Background

Streams are a fundamental part of Linux command-line experience. The concept is inherited from Unix.

Following is the “The Unix philosophy” by Peter H. Salus:

  • Write programs that do one thing and do it well.
  • Write programs to work together.
  • Write programs to handle text streams, because that is a universal interface.

Let me provide some context.

Back when Unix was invented, computers had a minuscule amount of memory compared to today. A big machine had memory in the order of kilo-bytes. That put some serious limitation on how big a single program could be.

The solution was to have small programs that could easily be combined together for complex task. The method for combining programs is with pipes, hence the title.

Each program can read from an input stream and write to an output stream. You can connect the output stream of one program to the input stream of another with pipes, the | symbol.

The input stream is called stdin, output is stdout. There is also another output stream for errors called stderr. Where std is short for standard.

Here is an old demonstration of pipes where Brian Kernighan (Unix co-inventor) use very simple programs and pipes to build a spellchecker. Most of the commands used in the demo doesn’t exist anymore. However, you can check out this repository to see how the demo can be recreated using commands found on more modern systems.

Examples

In today’s world, pipes are great for creating scripts to automate tasks without creating a lot of intermediate files.
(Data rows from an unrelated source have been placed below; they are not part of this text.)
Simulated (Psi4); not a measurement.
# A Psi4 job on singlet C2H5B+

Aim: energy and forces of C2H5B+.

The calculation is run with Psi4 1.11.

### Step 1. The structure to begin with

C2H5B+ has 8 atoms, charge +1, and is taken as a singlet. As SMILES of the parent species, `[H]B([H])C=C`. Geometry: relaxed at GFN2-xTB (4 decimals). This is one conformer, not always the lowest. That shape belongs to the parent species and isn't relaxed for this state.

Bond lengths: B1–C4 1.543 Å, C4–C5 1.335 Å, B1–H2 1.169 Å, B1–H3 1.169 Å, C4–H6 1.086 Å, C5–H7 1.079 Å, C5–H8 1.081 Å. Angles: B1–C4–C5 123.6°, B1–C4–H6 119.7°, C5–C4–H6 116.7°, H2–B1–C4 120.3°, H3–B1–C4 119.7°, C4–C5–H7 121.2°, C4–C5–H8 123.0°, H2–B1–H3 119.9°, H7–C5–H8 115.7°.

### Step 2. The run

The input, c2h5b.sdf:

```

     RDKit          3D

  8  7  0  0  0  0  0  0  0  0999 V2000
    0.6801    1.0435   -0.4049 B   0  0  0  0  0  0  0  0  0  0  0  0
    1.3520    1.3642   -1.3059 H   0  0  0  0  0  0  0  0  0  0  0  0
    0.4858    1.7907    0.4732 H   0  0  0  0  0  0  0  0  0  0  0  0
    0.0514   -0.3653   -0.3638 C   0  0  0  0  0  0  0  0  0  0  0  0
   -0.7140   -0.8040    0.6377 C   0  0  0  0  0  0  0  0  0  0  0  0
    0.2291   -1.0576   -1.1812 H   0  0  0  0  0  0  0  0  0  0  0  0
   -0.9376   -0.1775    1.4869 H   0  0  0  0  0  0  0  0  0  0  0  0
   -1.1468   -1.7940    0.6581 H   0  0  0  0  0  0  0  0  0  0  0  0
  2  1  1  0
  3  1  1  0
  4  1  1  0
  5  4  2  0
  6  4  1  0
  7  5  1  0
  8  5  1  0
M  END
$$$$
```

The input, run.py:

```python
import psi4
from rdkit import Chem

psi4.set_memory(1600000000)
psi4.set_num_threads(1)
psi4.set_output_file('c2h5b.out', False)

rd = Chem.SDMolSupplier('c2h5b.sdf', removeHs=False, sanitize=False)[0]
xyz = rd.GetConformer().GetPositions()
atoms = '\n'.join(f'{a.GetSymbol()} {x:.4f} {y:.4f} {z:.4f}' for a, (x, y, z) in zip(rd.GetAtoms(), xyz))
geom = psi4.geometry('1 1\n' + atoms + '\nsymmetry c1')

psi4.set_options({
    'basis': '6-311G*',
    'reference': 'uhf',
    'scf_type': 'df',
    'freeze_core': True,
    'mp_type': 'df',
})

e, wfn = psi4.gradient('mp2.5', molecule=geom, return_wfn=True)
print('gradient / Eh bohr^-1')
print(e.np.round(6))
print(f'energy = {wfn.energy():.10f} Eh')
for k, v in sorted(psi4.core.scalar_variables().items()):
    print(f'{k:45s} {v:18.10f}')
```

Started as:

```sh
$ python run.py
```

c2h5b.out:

Pipes are also a powerful tool to filter and transform text interactively. As example, let’s look at how you can use pipe when debugging issues related to a faulty USB device.

First thing we could try is to simply list all the hardware in our machine.

lshw

That created a lot of output. Let’s see if we can narrow it down.

lshw | grep -i usb

The grep command is used to filter the output to only lines containing the word “usb”. The -i flag makes it case-insensitive. We use itbecause it might be spelled “usb”, “USB” or maybe “Usb”.

Just looking at lines with “USB” in them doesn’t help us much. We need some lines above an below to provide some context. Let’s try again with a context window of 10 lines.

lshw | grep -C10 -i usb

Look to see if the device shows up and that it has been claimed by a driver.

We could also try to check kernel messages with the command dmesg.

dmesg | grep -i usb

Note: dmesg needs to be run as root.

We might also try to look for the last (tail) 10 lines of output when we plug the device in.

dmesg | tail -n 10

Redirect to files

Being able to redirect streams to files is really handy.

We can redirect stdout to a file with >.

lshw > hardware.txt

We can redirect stderr with 2>.

lshw 2> errors.txt

To redirect both stdout and stderr, use &>.

lshw &> output.txt

Last, we can redirect stdin using <.

wc -l < hardware.txt

wc is short for word count. However, we can count lines instead by setting -l flag.